Suppose we have a citation matrix \(\mathbf{X}\), where \(x_{ij}\) is the number of citations from journal \(j\) to journal \(i\). Then the citation profile of journal \(j\) is the proportion of its references assigned to each of the other journals, given as the vector \(\mathbf{p}_j\), for \((\mathbf{p}_{j})_{i} = \frac{x_{ij}}{\sum_i x_{ij}}\).

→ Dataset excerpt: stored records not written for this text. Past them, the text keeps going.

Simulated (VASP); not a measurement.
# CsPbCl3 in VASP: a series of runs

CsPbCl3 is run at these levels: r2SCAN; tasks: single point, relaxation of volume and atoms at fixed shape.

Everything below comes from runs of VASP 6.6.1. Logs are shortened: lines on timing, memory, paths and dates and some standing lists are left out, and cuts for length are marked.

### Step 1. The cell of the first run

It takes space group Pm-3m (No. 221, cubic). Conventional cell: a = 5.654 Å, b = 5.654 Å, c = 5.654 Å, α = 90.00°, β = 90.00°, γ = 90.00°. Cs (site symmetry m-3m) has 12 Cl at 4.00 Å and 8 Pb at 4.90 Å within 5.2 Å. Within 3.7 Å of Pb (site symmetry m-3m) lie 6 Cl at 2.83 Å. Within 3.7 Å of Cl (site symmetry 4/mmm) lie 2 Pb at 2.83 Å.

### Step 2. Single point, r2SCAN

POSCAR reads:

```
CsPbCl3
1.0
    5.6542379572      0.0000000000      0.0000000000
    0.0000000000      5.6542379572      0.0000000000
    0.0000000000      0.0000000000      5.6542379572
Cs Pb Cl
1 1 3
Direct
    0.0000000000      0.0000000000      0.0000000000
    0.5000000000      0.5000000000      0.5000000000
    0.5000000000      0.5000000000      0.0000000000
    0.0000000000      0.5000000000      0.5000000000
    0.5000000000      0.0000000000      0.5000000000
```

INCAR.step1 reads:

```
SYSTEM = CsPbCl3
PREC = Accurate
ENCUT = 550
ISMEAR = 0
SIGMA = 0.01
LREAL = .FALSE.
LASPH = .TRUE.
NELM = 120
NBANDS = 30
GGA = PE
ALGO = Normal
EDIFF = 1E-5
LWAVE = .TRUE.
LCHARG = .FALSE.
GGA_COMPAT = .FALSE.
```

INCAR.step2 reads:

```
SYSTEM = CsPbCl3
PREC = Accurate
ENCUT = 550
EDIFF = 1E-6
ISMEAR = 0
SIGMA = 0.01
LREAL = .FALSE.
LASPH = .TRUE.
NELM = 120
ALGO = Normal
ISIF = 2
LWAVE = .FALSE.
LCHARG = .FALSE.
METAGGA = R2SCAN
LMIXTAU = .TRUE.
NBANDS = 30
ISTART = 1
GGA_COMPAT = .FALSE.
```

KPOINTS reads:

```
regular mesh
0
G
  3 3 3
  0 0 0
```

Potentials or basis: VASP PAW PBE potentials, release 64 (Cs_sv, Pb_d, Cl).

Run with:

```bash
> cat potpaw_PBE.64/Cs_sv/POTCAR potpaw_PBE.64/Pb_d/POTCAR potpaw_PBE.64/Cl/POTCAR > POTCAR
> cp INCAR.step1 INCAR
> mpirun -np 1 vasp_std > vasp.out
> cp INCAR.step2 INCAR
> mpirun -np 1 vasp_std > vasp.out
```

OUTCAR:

For example, if \(\mathbf{X}\) were the following citation matrix,
library(scrooge)
X <- citations[1:6, 1:6]
## AmS AISM AoS ANZS Bern BioJ
## AmS 0 1 2 0 0 0
## AISM 0 0 3 3 5 0
## AoS 9 24 0 4 53 18
## ANZS 0 5 2 0 0 0
## Bern 1 7 27 0 0 0
## BioJ 0 0 3 2 0 0
then the citation profiles, arranged side-by-side as a matrix \(\mathbf{P}\), would be
P <- cprofile(X)
## AmS AISM AoS ANZS Bern BioJ
## AmS 0.0 0.03 0.05 0.00 0.00 0
## AISM 0.0 0.00 0.08 0.33 0.09 0
## AoS 0.9 0.65 0.00 0.44 0.91 1
## ANZS 0.0 0.14 0.05 0.00 0.00 0
## Bern 0.1 0.19 0.73 0.00 0.00 0
## BioJ 0.0 0.00 0.08 0.22 0.00 0
Every column sums to one.
colSums(P)
## AmS AISM AoS ANZS Bern BioJ
## 1 1 1 1 1 1
Suppose that our journals have been arranged into clusters, perhaps by a domain expert or as the output of a community detection algorithm.
The following clustering puts Annals of the Institute of Statistical Mathematics (AIMS), Australian and New Zealand Journal of Statistics (ANZS) and Bernoulli (Bern) together in one group, whilst Annals of Statistics (AoS), American Statistician (AmS) and Biometrical Journal (BioJ) each form singleton groups.
comm <- c(AmS = 1,
AIMS = 2,
AoS = 3,
ANZS = 2,
Bern = 2,
BioJ = 4)
The community profiles are the average of their members’ journal profiles. In the case of communities with just one member, the community profile is the same as that journal’s profile.
C <- community_profile(X, comm)
## V1 V2 V3 V4
## AmS 0.0 0.01 0.05 0
## AISM 0.0 0.08 0.08 0
## AoS 0.9 0.78 0.00 1
## ANZS 0.0 0.05 0.05 0
## Bern 0.1 0.07 0.73 0
## BioJ 0.0 0.02 0.08 0
Because groups 1, 3 and 4 are singletons, their profiles are equal to the journal profiles of AmS, AoS and BioJ, respectively. Group 2’s profile is equal to the average of its member profiles, though this definition may change.
The package quadprog
is designed to solve quadratic programming problems of the form \[\min\,\Bigl\{ -\mathbf{d}^\text{T} \mathbf{b} + \frac12 \mathbf{b}^\text{T} \mathbf{D} \mathbf{d} \Bigr\}\] subject to the constraints \[\mathbf{A}^\text{T} \mathbf{b} \geq \mathbf{b}_0.\]
We have the following scenario. We want to minimise the Euclidean distance between \(\mathbf{b}\), an unknown point somewhere in the convex hull of the community profiles, and \(\mathbf{p}\), a (given) journal profile that may be outside the convex hull, but somewhere within the \(k-1\) simplex, where \(k\) is the total number of journals.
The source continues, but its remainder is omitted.